Arkansas baseball 4-9

NWA Democrat-Gazette/J.T. WAMPLER LSU's Josh Smith connects with the ball Saturday April 8, 2017 at Baum Stadium in Fayetteville.

J.T. Wampler

FAYETTEVILLE, Ark. — Someone operating the speaker system at Baum Stadium momentarily forgot which team was visiting.

As LSU readied itself to try to erase an 8-5 deficit it had been chipping away at for the last two innings, someone played Survivor’s 1980s classic anthem “Eye of the Tiger” over the stadium speakers.

Wrong move.

LSU improbably rallied from seven runs down through six innings to even the series with Arkansas with a 10-8 win Saturday night. The Tigers scored five runs in the top of the ninth inning, four of which came across with two outs on the courtesy of one big error.

“Sometimes luck is the residue of design,” said LSU coach Paul Mainieri, channeling baseball icon Branch Rickey.

With the go-ahead run at second base, Kramer Robertson hit what should’ve been a game-ending ground ball. But after fielding it cleanly, shortstop Jax Biggers fired high of first base, allowing the go-ahead run to come home.

Mainieri told Robertson before the at-bat he wanted his senior shortstop to force a difficult play.

“If it’s a pop-up to the infield, nothing good is going to happen,” Mainieri recalled. “He smashed that ball and forced the kid to make a play.”

The Razorbacks then made another error on Greg Deichmann’s ensuing chopper to second base. Arkansas employed a shift against Deichmann, putting second baseman Carson Shaddy in shallow right field. Shaddy had to charge the slow bouncer and fell as he was trying to field it, allowing Robertson to score.

Those were the first two errors committed by Arkansas in the series.

All told, LSU’s five ninth inning runs came home courtesy of a bases-loaded hit batter, a wild pitch and a pair of errors.

Of course, it still wasn’t going to be easy after that.

Closer Hunter Newman came on to protect the two-run lead and immediately found himself in trouble.

He walked pinch-hitter Evan Lee to start the inning, then allowed a double to No. 8 hitter Evan Cole to put the tying run in scoring position with nobody out.

“Leadoff walks are never good, especially in the ninth inning,” Newman said. “I had to get over that and start making pitches.”
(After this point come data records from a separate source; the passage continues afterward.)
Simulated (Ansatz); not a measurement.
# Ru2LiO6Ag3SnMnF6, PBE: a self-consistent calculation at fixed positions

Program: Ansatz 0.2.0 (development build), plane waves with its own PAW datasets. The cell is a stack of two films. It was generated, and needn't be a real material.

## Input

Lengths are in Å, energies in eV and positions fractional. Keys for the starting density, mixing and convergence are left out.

He locked in. He was the first LSU pitcher to retire Biggers on the night, getting him to pop up to second base for the first out. Leadoff man Jake Arledge then flew out to shallow left field, keeping the runners in place.

Then, Mainieri went against conventional wisdom. He decided to intentionally walk first baseman Chad Spanberger to load the bases and put the winning run on base on purpose.

Going into that at-bat, Spanberger was 3 for 4 with five RBIs and had already crushed a mammoth home run — his second of the series — to straight away center field into the teeth of a strong wind.

“Spanberger was so hot,” Mainieri said. “… He proved even with the wind blowing in, the ball park can’t hold him. Even though I have a lot of respect for (Luke) Bonfield — he’s a great hitter — I just thought we’d take our chances.”

The move paid off. Newman struck out Bonfield on an 0-2 curveball to leave the bases loaded and preserve the win. It was the sixth time Arkansas stranded three runners to end an inning in the series.

All of which is crazy considering the way the game started.

LSU starter Jared Poché needed 76 pitches to get through his 3.1 innings, as Arkansas worked him for seven runs on nine hits and a pair of walks. It was only the second time this season he failed to make it through the seventh inning.

Meanwhile, LSU could not figure out Arkansas junior right-hander Trevor Stephan, who finished with seven strikeouts against zero walks, and exited with an 8-2 lead.

LSU will send freshman Eric Walker to the mound at 1 p.m. Sunday looking for the series win. They’ll be coming off a win that only counts as one, but feels bigger than that.

“I don’t want to say (tonight was) a must win, but it’s a really, really good win. It lifts our spirits a lot,” said Robertson before unintentionally evoking a certain rally creature (LSU's Rally Possum that fueled its late-season run a year ago starting with an improbable win over Arkansas), “it would’ve been really easy for us to roll over and play dead.”